Object Lesson
In college, I took a creative writing class taught by a visiting famous writer.
His style was Hemingway-granular, Carver-cryptic. At nineteen, my style was TBD. I liked big words and was very fond of adjectives, which he kept telling me to choose between.
I liked description. He did not.
I liked my characters to say what they meant when they spoke, and clearly; he loved non-sequitur and inference.
I wanted to explain things. He told me people aren’t interested in explanations, they just want shit to happen.
He was nice to me. He was not nice at all to the middle-aged suburban lady who was taking advantage of the Outside Special Student Program.
He smoked in class. I didn’t care. Suburban lady did. She complained. He kept smoking.
I wrote a story in the first person about exploring a basement and getting swallowed up in it as metaphor for our superficially mundane lives masking dark secrets. I used the word “burgeoning.” He hated it.
Suburban lady dropped the class. Soon after she called me up (turns out she knew my parents) to rant about the famous writer and his arrogance. I had to agree. I mean, she was right.
One class- and classes were seminars, three hours long- he told us about his weekend at the racetrack. We talked about horses and gambling. The subject of writing didn’t come up once.

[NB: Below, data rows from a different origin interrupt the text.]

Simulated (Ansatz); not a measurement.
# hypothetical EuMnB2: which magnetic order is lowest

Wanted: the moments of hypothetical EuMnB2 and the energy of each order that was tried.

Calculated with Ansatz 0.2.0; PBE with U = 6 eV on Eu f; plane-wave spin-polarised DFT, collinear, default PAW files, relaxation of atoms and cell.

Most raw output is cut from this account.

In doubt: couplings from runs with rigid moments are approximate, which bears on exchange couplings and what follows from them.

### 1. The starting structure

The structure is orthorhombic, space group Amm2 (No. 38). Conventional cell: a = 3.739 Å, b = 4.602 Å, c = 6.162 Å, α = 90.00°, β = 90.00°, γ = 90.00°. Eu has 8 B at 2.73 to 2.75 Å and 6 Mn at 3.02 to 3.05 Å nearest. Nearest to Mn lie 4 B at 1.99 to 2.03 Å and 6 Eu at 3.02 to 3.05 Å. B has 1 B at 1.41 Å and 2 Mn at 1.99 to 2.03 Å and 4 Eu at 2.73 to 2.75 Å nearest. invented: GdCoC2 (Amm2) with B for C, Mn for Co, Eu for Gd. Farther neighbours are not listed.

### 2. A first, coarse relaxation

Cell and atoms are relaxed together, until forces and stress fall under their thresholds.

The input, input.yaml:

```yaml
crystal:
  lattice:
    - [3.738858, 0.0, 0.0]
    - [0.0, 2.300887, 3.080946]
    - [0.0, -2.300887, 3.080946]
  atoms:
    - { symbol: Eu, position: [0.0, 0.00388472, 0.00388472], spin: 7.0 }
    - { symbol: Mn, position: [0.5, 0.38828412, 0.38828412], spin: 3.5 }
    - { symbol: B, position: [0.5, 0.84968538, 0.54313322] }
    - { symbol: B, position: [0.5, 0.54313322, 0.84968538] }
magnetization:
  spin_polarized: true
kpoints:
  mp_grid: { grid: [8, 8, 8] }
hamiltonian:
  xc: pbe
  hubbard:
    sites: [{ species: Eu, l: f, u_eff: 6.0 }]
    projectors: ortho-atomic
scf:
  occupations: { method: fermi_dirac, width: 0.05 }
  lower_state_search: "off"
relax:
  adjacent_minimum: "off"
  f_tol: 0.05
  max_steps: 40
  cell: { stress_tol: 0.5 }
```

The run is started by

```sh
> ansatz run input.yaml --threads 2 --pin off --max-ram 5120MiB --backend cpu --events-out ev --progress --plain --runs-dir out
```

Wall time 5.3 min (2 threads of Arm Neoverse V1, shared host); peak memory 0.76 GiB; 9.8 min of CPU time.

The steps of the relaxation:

I deliberately flattened a story about a father and young son fishing, and the father tries to tell his son he’s divorcing the mom, but he can’t. Then, the father starts fantasizing about throwing the son overboard so he doesn’t have to go through telling him about the divorce. The father ultimately doesn’t, and they just go back to shore even though they haven’t caught any fish and the kid still doesn’t know about the divorce.
He said it was the best thing I’d ever written.
By the end of the semester, I wasn’t much of a writer, though I now knew what the famous writer liked. I also learned something about how, at that time, the world worked.